If the deceased was linked to a crime in any way then an examination of the coroners' records, court assizes and websites such as www.oldbaileyonline.co.uk will provide all the intimate details that will help to ensure that the story is complete and the programme a success.

All this from one just headstone!

When I was researching for the BBC One Wales programme 'Dead Interesting People' several years ago, I spent some time in churchyards all over Wales and there are several which stick in my mind even though eventually their stories were rejected for being too sad.

Louisa Maud Evans

In Cathays cemetery in Cardiff there is a memorial to Louisa Maud Evans, which forms part of their heritage trail (another clever idea to attract more people).

Louisa Maude Evans

Louisa Maude Evans

Louisa was a young domestic servant with Hancock's circus who fell to her death during a freak ballooning accident during the Cardiff Exhibition of 1896. The inscription on the memorial describes the accident and offers a fitting epitaph for a young life tragically lost.

Eye-catching inscriptions

When I was at St Mary's Church in Mold there is an inscription which caught my eye, stopping me in my tracks and made me think about about this young man's incredible journey through life.

"In memory of Isaac Hughes formerly of Pwllmelyn. He was an adventurer at the gold mines in California where by an accident he lost both his eyes. He then returned home and resided at 22 New Street Mold. He died July 15th aged 39 years"

And in the same part of the churchyard is the headstone for John Corbett.

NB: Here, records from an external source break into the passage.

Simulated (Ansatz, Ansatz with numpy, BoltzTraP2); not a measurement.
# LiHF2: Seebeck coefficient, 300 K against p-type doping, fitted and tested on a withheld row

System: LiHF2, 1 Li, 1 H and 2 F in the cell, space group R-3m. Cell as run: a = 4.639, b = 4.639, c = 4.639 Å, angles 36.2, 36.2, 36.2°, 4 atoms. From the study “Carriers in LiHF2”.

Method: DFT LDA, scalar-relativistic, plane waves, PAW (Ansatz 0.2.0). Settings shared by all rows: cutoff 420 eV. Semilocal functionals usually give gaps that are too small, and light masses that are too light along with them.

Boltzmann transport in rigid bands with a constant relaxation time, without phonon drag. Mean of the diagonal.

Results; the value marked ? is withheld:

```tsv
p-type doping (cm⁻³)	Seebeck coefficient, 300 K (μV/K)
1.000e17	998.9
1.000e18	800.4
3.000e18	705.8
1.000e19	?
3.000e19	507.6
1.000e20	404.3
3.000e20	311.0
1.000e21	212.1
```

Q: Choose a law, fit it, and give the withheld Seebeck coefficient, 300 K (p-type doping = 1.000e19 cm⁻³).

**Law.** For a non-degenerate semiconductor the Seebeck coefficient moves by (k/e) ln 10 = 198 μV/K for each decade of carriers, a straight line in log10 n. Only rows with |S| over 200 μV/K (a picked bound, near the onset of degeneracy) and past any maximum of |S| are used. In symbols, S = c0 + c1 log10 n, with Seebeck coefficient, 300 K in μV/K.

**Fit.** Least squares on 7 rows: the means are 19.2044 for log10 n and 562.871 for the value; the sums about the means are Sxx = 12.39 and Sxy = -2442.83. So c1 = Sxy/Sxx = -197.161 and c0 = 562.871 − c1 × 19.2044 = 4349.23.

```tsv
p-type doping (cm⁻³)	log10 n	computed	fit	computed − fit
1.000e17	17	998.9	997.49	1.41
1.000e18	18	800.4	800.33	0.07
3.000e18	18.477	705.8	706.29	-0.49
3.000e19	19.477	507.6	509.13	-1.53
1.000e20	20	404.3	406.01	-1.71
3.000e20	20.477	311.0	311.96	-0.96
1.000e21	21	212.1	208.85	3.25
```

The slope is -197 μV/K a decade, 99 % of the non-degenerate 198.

"Here lieth the body of John Corbett who was led by his pretended friends in Stockport near Manchester to a strange and dangerous place and thrown into the deep to be no more but in his life was honest and sincere. God's word was his guide and rule who departed this life Feb 22nd 1822 aged 25 years"

Gravestone of John Corbett

The inscription above tells just part of an incredible story and one which deserves to be fully researched. I really hope that anyone researching John Corbett's family history takes time to locate his grave and his headstone and doesn't simply rely on the indexes of deaths available on the internet which cannot possibly tell his sad story.